Sallie Mae continues to invest in Muncie, IN, opening its doors to the public this week to show a $5 million expansion to its call center, and to look for new workers.
Student loan defaults have dangerous consequences for the nation as well as for the defaulters. It is the taxpayers who typically have to bear a large share of the costs of student loan defaults. For the student loan borrower, a default means additional burden of interest expenses and a permanent stain on his or her credit history. There are many companies whose default-prevention efforts have succeeded in averting default on millions of student loan accounts. Sallie Mae is a good case in point.
Apart from being one of the nation’s most well known financial services companies, Sallie Mae is also known for its contributions toward preventing billions of dollars in student loan defaults. The company says that last year its employees worked with nearly two million student borrowers, who were behind their payments, counseled them, pointed out their options to them and ultimately helped them pay off their loans, preventing $41 billion in federal and private education loan defaults, thereby saving billions in taxpayers’ money.
VP of private credit collections at Sallie Mae, Dan Vipperman, praised the efficiency of its workforce, the majority of whom were the products of Ball State and Ivy Tech universities.

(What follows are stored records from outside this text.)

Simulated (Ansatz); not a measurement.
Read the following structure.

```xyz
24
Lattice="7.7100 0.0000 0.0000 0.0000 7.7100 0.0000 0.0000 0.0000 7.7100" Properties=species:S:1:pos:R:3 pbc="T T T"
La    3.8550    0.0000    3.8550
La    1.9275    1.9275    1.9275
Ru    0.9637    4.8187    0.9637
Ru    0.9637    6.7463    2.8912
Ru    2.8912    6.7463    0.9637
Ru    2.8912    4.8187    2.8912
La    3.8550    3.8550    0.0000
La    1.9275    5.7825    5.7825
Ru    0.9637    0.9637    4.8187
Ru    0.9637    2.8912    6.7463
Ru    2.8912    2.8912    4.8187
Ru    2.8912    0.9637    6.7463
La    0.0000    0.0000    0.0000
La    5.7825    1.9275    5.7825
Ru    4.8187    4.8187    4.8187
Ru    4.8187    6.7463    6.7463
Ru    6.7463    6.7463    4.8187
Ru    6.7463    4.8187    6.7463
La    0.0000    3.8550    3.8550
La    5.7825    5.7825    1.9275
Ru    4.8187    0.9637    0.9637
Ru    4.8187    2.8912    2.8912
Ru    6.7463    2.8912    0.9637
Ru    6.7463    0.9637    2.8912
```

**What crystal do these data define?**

Sallie Mae also happens to be one of the largest private employers with more than 500 employees under its payroll. And this figure is going to surge soon, as the company is going to start a talent hunt to fill up 200 vacancies for its expanded call center operation at Muncie. The new hires will work as service and collection agents for Sallie Mae. The expanded workforce is going to serve 25 million customers and handle wide-ranging products and services including so-called “529” college savings plans.
The pay-package is incentive-based. In a news statement the company revealed that the average employee’s income potential will depend on the amount of collection. Average employees are expected to make $30,000, depending on their communications skills and convincing power.
With an attractive pay package, an array of benefits and a state-of-the-art facility, the company is likely to attract the best talents for its Muncie branch. And with a team of efficient professionals at its disposal, it will now be easier for the company to carry on with its default-preventing efforts.